The Philadelphia Print Shop West maintains an inventory of original antique maps of Oklahoma and the Indian Territory.  The history of these political entities is fascinating and runs from 1824 until Oklahoma statehood in 1907.  Click on the button below to see our inventory of original antique maps of Oklahoma and the Indian Territory.

The first appearance of the Indian Territory was in 1824, when Arkansas Territory was shrunk by drawing a line along the longitude line 40 miles west of the southwest corner of Missouri; the lands to west of this were set aside as Indian Territory.  For the only time in its history, the Indian Territory actually grew in size between 1828 and 1834.  In the former year, the border with Arkansas was pushed eastward because of an 1825 treaty with the Choctaw Indians, which made the border pivot on a point 100 paces east of Fort Smith.  Then in 1834, the Indian Intercourse Act stated that the land set aside for the Indians included “…all that part of the United States west of the Mississippi and not within the states of Missouri and Louisiana, or the territory of Arkansas…”.   This areas did become Indian territory, however, because that same year the Michigan Territory was expanded to the Missouri River, the actual Indian Territory was not as big as stated in the act.

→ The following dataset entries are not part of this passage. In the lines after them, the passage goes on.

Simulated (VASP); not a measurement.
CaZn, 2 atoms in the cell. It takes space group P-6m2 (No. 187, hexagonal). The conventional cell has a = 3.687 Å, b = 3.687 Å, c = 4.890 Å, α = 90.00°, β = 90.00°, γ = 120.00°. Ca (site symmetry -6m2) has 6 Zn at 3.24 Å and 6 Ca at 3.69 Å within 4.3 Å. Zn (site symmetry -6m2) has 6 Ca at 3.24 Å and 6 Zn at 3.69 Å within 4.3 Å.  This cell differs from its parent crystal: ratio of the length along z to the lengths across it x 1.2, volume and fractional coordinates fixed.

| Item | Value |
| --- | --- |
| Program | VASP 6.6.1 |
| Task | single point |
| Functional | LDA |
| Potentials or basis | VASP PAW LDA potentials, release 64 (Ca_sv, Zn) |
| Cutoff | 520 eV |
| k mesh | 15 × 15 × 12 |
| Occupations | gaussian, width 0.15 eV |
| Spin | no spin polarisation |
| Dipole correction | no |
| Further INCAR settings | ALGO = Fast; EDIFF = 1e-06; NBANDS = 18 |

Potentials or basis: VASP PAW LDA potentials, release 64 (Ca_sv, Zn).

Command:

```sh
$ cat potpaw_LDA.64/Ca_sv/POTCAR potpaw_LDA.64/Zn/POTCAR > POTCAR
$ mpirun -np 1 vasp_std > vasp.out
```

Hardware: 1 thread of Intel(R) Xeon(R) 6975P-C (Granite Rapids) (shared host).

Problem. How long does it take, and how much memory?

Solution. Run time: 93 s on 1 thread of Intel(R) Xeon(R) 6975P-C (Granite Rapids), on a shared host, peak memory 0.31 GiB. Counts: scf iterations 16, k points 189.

This land was given to the Indians essentially because no one else wanted it.  This changed as time went on, with the result that the Indian’s territory was gradually reduced until with Kansas-Nebraska Act of 1854, it essentially took on the shape of what is today Oklahoma.  After the Civil War, and in part because of Indian support for the Confederacy, part of that territory was taken away from the Indians by the Federal Government.  This was held by the government, but pressure continued to build by Anglo-Americans to open it up for settlement until finally in 1890 an Oklahoma Territory was created in the western part of what had been the Indian Territory.  The citizens of the Indian Territory tried to get admitted as the State of Sequoyah in 1905, but Congress didn’t want to have two states in such a small area–especially if one was dominated by the Indian tribes–so in 1907, the Indian Territory and Oklahoma Territory were combined into the state of Oklahoma.